I’m always looking for great examples of simple things that any of us can do to be more mindful – aware and intentional – about how we approach work and the rest of life. Last week, I heard two great ones from my friend and colleague, Jeff Smith of Voltage Leadership Consulting. Jeff is a former financial services executive, runs a very successful business and is a member of our Conduit program for coaches and our Life GPS certification program. With his permission, I’m sharing with you what he’s been doing that’s working.
We were talking about 2016 goals in our monthly Conduit call last Friday and Jeff shared that his goal for this year is to be more mindful in day to day life. The cool thing about Jeff’s goal is he’s already implementing simple but effective ways to follow through on his goal.
The first is to show up five minutes early. Like so many of us with racked and stacked calendars and to-do lists, Jeff found himself getting to meetings and calls with zero margin for error in terms of being on-time. That left him with no space or bandwidth to start his meetings fully present. Beginning a couple of months ago, he made a commitment to show up five minutes early for every commitment on his calendar. It’s a simple move that has had a big impact. He uses that five minutes to take some deep breaths to clear out the mental chatter that remains from what he was doing just before. Then he shifts to thinking about what he’s trying to do in the next event and how he needs to show up to make that happen.
Jeff has implemented another simple move that has deepened his connection with Henry, the youngest of his four children. (That’s Henry and Jeff in the picture that accompanies this post.) Driving Henry to school every morning has been a daily routine of Jeff’s for awhile now. After setting his goal of being more mindful, Jeff made a simple change in the seven-minute drive that has paid big dividends in his relationship with Henry. He turned off the radio. That’s it. By turning off the radio, Jeff created space for Henry and him to talk. As a result, he’s learned a lot about what’s on Henry’s mind, what he’s doing in school and what’s going on with him and his friends.
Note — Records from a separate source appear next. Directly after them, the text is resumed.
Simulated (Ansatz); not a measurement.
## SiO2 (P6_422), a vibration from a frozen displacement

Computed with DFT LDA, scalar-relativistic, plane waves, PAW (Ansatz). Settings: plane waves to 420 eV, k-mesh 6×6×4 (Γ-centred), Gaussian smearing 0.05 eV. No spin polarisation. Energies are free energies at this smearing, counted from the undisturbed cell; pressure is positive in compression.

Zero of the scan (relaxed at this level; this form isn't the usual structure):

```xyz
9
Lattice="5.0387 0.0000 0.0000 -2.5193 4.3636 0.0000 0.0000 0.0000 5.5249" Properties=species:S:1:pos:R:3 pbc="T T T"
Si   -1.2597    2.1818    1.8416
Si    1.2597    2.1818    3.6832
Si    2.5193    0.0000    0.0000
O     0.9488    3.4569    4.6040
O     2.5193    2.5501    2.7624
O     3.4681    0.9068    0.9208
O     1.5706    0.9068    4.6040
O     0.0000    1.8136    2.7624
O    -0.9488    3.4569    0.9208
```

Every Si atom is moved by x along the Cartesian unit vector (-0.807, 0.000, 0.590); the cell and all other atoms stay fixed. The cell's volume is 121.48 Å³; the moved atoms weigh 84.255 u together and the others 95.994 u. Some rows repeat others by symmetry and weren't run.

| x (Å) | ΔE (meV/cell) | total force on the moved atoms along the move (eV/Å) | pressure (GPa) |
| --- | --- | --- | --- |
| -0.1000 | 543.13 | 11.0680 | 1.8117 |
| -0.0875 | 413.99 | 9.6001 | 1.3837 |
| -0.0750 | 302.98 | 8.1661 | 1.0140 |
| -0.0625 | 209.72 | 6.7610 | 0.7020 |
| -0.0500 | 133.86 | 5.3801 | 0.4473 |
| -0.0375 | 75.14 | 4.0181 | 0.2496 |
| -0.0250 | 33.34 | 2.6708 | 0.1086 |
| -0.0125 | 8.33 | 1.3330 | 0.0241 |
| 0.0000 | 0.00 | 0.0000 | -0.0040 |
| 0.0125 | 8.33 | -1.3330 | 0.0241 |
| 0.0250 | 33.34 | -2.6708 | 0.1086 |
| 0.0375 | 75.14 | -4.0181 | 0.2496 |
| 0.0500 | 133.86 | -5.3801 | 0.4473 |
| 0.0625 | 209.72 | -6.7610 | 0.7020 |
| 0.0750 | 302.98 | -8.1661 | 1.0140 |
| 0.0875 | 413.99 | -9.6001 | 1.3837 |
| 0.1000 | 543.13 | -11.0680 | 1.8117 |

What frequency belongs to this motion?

One of the biggest dividends of a radio-free ride for Jeff has come in the evening when they both get home. He told us that, “Instead of just asking, ‘How was your day?’, I can follow up on specific things we talked about in the morning. It’s made a big difference in the quality of our relationship.”
And that leads to the overall point of this post. Jeff is becoming more mindful by making a couple of simple changes in his life that are relatively easy to do and are definitely making a difference. What simple changes do you want to make to be more mindful this year?